Isadora McLeay and Imogen Evans are AFLW players currently taking part in an internship at Disney and ESPN, where they are given the opportunity to gain real-life work experience while having the flexibility to pursue their footballing goals and aspirations.
This week, the girls discuss what exactly what happens when a 10-game season comes to a close while other teams are vying for the premiership.
Imogen Evans, Collingwood
The 10-round home and away season was officially over for eight AFLW teams on Nov. 5 which begs the question, what do AFLW players do now?
For most, it means returning to full-time work, as well as a bunch of 'footy trips'.
The abrupt end to Collingwood's season was difficult to comprehend. I found it hard to believe that we didn't have training the following week, seeing as we were 'supposed' to be playing finals, an opportunity we starved ourselves of through poor performances.
It's such a weird feeling, going from a completely structured and rigid routine to suddenly having endless autonomy over your routine.
In season, footy is all that I worry about.
When I wake up I'm thinking about how I can best prepare myself for training. I have to say no to a lot of social events because I have training or a game to play (which I'm not complaining about, just stating the facts), constantly planning my nutrition so that I'm adequately fuelled for the demands of my varying week, worrying about getting enough quality sleep, ensuring I'm always doing my recovery, mediating, and journaling in order to keep my mind healthy.
AFL is a lot more than a game, it's a lifestyle and when it ends, it's an adjustment. Especially when preseason 2024 doesn't begin for at least another six months. It's a long break in between drinks.

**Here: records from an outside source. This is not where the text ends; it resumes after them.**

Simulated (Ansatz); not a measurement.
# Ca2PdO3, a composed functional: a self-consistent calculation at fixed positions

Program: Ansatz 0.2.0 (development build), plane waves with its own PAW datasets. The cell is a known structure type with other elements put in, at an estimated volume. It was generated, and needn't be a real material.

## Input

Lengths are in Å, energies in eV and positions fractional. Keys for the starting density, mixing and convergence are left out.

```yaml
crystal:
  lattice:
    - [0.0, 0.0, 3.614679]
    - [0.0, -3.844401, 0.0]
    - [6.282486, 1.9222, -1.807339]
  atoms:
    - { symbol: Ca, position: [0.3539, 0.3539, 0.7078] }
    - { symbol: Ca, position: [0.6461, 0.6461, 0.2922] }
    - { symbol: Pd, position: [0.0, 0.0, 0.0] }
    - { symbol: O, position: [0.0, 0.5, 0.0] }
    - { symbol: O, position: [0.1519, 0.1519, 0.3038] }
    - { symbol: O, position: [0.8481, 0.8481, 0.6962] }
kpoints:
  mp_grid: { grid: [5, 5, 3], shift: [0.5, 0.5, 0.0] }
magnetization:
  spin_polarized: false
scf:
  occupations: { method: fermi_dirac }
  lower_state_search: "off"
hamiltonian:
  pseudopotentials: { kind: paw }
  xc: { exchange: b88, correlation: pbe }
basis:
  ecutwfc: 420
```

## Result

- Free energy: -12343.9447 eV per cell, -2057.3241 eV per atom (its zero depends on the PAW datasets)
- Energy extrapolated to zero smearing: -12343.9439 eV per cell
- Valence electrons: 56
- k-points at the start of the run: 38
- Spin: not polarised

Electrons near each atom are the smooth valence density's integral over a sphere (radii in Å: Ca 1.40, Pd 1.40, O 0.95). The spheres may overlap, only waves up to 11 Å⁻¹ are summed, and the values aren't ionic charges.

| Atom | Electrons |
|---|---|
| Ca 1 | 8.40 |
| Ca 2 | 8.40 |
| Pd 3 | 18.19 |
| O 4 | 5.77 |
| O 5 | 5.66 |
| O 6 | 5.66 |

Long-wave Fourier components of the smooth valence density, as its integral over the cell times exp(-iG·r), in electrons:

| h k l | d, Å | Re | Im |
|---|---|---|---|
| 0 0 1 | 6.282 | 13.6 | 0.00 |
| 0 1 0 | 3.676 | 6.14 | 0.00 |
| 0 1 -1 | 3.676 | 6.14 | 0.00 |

For me, I'm lucky enough to be working part-time at ESPN. So I now have time to fly home and see my family, catch up with friends, and get back to work on weaknesses identified during the season.
My plans are to have a bit of a break from the mental demands of AFL and its subsequent environment.
I'm going to run a half marathon and complete a triathlon within the next three months before I start shifting my focus to more footy-specific training in early 2024.
Even though our offseason is tremendously long, from a glass half full lens, it gives me loads of time that I can use towards improving myself as a footballer, outside of the pressures that come with elite sport, which is a luxury that men in the AFL don't necessarily have.
Isadora McLeay, GWS
After just 10 weeks, the season for the eight other clubs that didn't make finals is over.
With what felt like the longest preseason ever, for it all to be over in just over two months, after preparing since as early as January, is disappointing.
Over the next few weeks my teammates and I will sit and watch other teams fight for the ultimate prize, the premiership cup.
Feelings of jealousy and envy will prevail but to be able to watch how some of the best teams and players compete will be a real learning experience.
As the season only lasted 10 rounds to now plan the offseason accordingly is the challenge.
Some may think that now that the season is over players can now go do whatever they want until May next year, which isn't the case.
Some players will head back to their full-time jobs they've had to work around for the majority of the year, and unfortunately miss out on big offseason holidays, as their leave has already been used for in season trainings/games.
Players will be expected to start individual programs in January, so they aren't playing catch up when preseason starts, and the challenge of remaining motivated before the season begins. Finishing the season not where we wanted to be definitely helps feed the hunger to work even harder for the next season.
For now though, I will be tuning into AFLW Finals to be able to watch a new crowned premier.